3. The snow that is going to fall.

Do your snow dance, wear your pajamas inside out, pray to the snow gods: whatever you did as a kid to bring the snow when you didn’t want to go to school. But even without those hopeful superstitions, California could be in for a big year. Resorts in the Sierra can get some unfathomable accumulation when the conditions are right; Mammoth recorded a total snowfall during the 2010-2011 season of more than 660 inches, and the average hovers around 400 inches. To put it into perspective, last year’s tally was 176 inches. If, or should we say when, the big storms come, there’s no shame in pulling another childhood stunt and developing a sudden “sickness” so you can get fresh tracks midweek without the weekend lift lines (and score midweek ticket deals).
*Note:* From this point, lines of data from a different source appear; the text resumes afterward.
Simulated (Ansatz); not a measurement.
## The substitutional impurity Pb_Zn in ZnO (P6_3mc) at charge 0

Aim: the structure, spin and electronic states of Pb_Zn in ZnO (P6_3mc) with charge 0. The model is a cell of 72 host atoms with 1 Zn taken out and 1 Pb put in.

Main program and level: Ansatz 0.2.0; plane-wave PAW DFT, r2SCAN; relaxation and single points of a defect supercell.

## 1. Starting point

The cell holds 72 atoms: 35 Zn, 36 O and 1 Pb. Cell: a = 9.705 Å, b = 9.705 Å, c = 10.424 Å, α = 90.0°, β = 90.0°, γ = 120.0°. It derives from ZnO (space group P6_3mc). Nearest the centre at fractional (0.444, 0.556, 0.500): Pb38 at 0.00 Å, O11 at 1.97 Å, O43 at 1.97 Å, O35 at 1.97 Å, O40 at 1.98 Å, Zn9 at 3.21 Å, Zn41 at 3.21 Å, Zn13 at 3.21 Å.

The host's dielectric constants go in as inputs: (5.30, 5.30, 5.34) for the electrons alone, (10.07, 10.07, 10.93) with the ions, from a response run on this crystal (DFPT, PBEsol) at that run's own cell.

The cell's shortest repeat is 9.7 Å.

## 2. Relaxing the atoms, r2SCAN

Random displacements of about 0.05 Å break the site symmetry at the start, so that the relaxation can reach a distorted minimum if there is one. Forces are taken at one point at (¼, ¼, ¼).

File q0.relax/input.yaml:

4. New incentive for a ski vacation.

An ideal home base for a Tahoe ski vacation, the Resort at Squaw Creek has recently unveiled a swanky renovation.
An ideal home base for a Tahoe ski vacation, the Resort at Squaw Creek has recently unveiled a swanky renovation. Resort at Squaw Creek

This year, with conditions shaping up the way they are and resorts open well before Thanksgiving, holiday mountain vacations could be a viable possibility. Take advantage of your days off around Thanksgiving and Christmas and get yourself some fresh mountain air. With an amazing range of accommodation options and 15 alpine resorts, not to mention the backcountry, Lake Tahoe is an ideal vacation destination. Whether your style is crashing on a friend's couch, checking in with more friends than beds to a midrange South Lake Tahoe motel, or treating yourself to a stay at a posh place like the Resort at Squaw Creek, one of Tahoe’s premiere destination hotels that recently completed a $7 million guest room renovation, drawing inspiration from the scenery and nature of the Tahoe region. Whatever your style is, get away for the holidays, the only white Christmas you will have in San Francisco is one that is white with fog.

5. Beer tastes better after skiing.

The newly launched North Lake Tahoe Ale trail pairs adventure with post-adventure adult beverages.
The newly launched North Lake Tahoe Ale trail pairs adventure with post-adventure adult beverages. Tyler Bourns, North Lake Tahoe

The craft beer scene in Tahoe has exploded during the past year—the area now boasts seven breweries, giving you ample choices for your après ski hangout. In true Tahoe style, there's also a new Tahoe Ale Trail map, which explains how to go between breweries and restaurants via boat, bike, or hike. While SUP-ing for beer is out of the question for most of us during the winter, Ale Trail highlights are accessible from your favorite mountains. Northstar has Backyard Bar & BBQ, Rocker@Squaw, an extreme-skiing themed watering hole is in Squaw Village, and old favorite Tahoe Mountain Brewing Co. and newcomer Alibi Ale Works also promise delicious winter brews. In South Lake Tahoe, be sure to check out Stateline Brewery at Heavenly resort.

6. Fresh dating terrain.

If you are underwhelmed by San Francisco’s urban dating scene, your favorite data app might be a lot more exciting slope-side than in the city. Spend some time up in the mountains this winter, and just maybe, over après pints, you’ll meet a fellow powder junkie who also wants to wake up before sunrise for fresh tracks. With ample places to get cozy, good food and drink options, and tons of activities, Tahoe and Mammoth can be ideal places to find romance. Mountain towns seem to self-select for an active—and attractive—crowd. After all, beer isn’t the only thing that’s better after a day on the slopes, so strike up a conversation with the person sitting next to you on the chairlift. After all, flirting while riding Chair 22 at Mammoth is easy compared to the last line you ripped down Avalanche Chutes.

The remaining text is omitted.